Einstein-Yang-Mills Connections

Question

I am playing around with coupling a classical $SU(2)$ Yang-Mills theory to Einstein's equations.

Assuming spherical symmetry, the $SU(2)$ connection can be written \begin{equation} A = \omega(r)\tau_1 d\theta + \omega(r)\sin\theta \tau_2 d\theta + \cos\theta \tau_3 d\phi,\tag{1} \end{equation} where the $\tau_i$ are the generators of the $\mathfrak{su}(2)$ algebra.

A static spherically symmetric metric has the form \begin{equation} ds^2 = -T^{-2}(r)dt^2 + B^{-1}(r)dr^2 + r^2d\theta^2 + r^2\sin^2\theta d\phi^2.\tag{2} \end{equation}

The Yang-Mills equations are \begin{equation} D\star F = 0,\tag{3} \end{equation} along with the Bianchi Identity \begin{equation} DF = 0.\tag{4} \end{equation}

Clearly, $D$ contains the usual gauge covariant exterior derivative \begin{equation} DF = dF + [A\wedge F]\tag{5} \end{equation} with respect to the $SU(2)$ connection.

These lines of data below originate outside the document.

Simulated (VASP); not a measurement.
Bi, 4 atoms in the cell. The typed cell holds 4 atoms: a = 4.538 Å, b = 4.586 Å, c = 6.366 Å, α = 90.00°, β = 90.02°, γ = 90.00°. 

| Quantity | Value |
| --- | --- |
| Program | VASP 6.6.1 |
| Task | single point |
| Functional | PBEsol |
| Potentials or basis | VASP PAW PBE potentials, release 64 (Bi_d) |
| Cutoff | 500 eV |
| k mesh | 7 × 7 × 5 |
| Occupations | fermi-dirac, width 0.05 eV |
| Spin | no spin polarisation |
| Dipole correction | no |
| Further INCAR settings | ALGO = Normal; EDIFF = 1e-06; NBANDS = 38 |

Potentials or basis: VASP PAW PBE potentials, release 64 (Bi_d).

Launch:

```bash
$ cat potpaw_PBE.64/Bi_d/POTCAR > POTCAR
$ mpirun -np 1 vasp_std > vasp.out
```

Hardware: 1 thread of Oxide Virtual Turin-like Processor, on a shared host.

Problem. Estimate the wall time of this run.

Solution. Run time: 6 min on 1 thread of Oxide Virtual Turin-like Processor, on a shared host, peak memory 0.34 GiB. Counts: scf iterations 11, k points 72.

Here is where my question arises: since the Yang-Mills field lives in curved spacetime, shouldn't the gauge covariant exterior derivative include additional terms which describe the usual covariant derivative of $F$ with respect to the Levi-Civita connection on the spacetime manifold?

Answer 1

OP is considering Yang-Mills theory over a curved base space $(M,g)$. If the base space connection is the Levi-Civita connection $\nabla^{LC}=\partial+\Gamma$, then it doesn't matter whether one uses the gauge-covariant derivative $D=\partial+A$ or the full covariant derivative $\nabla=D+\Gamma$ since the Christoffel symbols $\Gamma$ drops out of the Yang-Mills theory and OP's eqs. (3), (4) and (5). This is mainly due to the torsionfreeness of the Levi-Civita connection $\nabla^{LC}$.

Answer 2

Levi-Civita connection makes its appearance only when some quantity is covariant under local Lorentz transformations. But if everything is invariant under local Lorentz transformations, the Levi-Civita connection is irrelevant. The metric and YM fields (which are of concern in Yang-Mills theory in curved space time) are invariant, while Riemann curvature is covariant (which is of concern in general relativity). That is why Christoffel symbol drops out of the Yang-Mills theory and OP's eqs. (3), (4) and (5). This fact has nothing to do with torsionfreeness condition of the Levi-Civita connection as the other answer is suggesting. It's true even under non-zero torsion condition.

A side note: Bianchi Identity is the same regardless of flat or curved space time, since metric does not show up in Bianchi Identity. On the otherhand, the Hodge dual $\star$ in Yang-Mills equation is metric-dependent.